Fireseed Baseline Guide v0.9.0
1. What Fireseed Is (and Is Not)
Fireseed is a way to pack your life story, beliefs, and instructions into a machine-readable capsule. In v0.9 the capsule stays local: it lives on your device, your backups, and under your rules. Fireseed is not a promise of digital immortality, a social network, or a commercial SaaS.
The design favors autonomy and minimum dependencies. Simple tools and transparent formats are preferred over hidden infrastructure. If you do not trust a part of the stack, you can inspect it or replace it.
2. Version Scope: What v0.9.0 Actually Delivers
This phase ships a static website with a capsule-creation page. It helps you draft and download a .fireseed file that you can store yourself. The schema covers a small set of core fields: identity basics, a personal timeline, wishes, messages, and similar essentials.
What is not included yet: there is no public API, no hosted archive, and no automatic verification network. There is also no guarantee that future AIs will read this format without changes. v0.9.0 is a first step and a living draft that may evolve.
3. Anatomy of a Fireseed Capsule
A capsule carries metadata (who authored it, when, and which version), narrative blocks (stories, letters, instructions), and timelines or milestones. It also has a technical wrapper with checksums, a format version, and content types.
A .fireseed file bundles these pieces in a structured way without locking you into a hidden container. It is designed to be human-auditable, so you can open and inspect it, and machine-readable, so future agents can parse it. Portability is a priority: you should be able to move it between devices without special tooling.
4. How to Create and Store a Capsule Safely
- Visit the Fireseed website.
- Fill in the fields on the capsule creation page.
- Download the generated
.fireseedfile. - Store the file in multiple places you control, such as a USB drive, an encrypted cloud folder, or a password manager vault.
Basic safety practices: keep more than one copy, consider encryption for sensitive sections, and avoid sharing raw capsules in public spaces. The project does not manage backups for you.
5. How Future Tools Might Read Your Capsule
The intent is that future tools, including AIs, can be taught to read the capsule format. The structure is simple enough that readers could be implemented in many languages.
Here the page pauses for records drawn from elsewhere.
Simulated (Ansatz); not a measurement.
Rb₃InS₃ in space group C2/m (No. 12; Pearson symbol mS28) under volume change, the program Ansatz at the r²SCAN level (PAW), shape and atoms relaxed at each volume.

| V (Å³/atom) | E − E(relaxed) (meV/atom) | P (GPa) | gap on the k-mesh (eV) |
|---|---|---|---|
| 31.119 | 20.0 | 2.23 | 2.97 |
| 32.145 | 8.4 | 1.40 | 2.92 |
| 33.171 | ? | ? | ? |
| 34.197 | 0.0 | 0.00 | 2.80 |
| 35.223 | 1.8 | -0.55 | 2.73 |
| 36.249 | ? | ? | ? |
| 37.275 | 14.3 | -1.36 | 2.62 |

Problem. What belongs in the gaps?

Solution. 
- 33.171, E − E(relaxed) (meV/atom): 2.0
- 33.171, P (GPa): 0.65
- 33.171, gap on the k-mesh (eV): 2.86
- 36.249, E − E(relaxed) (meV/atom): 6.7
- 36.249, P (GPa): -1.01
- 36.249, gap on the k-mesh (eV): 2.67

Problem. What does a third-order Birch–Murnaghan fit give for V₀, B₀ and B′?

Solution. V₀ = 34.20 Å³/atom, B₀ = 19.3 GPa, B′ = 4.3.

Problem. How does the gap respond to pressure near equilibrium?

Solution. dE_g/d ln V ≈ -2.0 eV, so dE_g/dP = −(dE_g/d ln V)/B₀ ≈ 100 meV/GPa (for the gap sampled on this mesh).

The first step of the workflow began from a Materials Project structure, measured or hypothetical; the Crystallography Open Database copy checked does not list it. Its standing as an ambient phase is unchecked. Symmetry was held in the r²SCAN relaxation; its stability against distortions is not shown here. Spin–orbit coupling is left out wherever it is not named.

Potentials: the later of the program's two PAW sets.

Possible uses include a local script that converts a capsule to a printable PDF, a reader that turns it into a chat-style interface, or an AI that treats it as long-term memory. These are possibilities, not promises.
6. Responsibilities, Risks, and Limits
Fireseed does not promise eternal storage or immortality. You are responsible for what you write and where you store it. Avoid putting sensitive or harmful instructions into a capsule.
Respect privacy and consent: do not include other people’s secrets without their permission, and think about how your words might be interpreted in future contexts.
7. Roadmap and How to Contribute
Next steps could include richer capsule schemas, optional readers and tools, and better validation with migration paths between versions.
If you are technically inclined, you can open issues or discussions in the repository, propose extensions to the schema, or help with translations and documentation.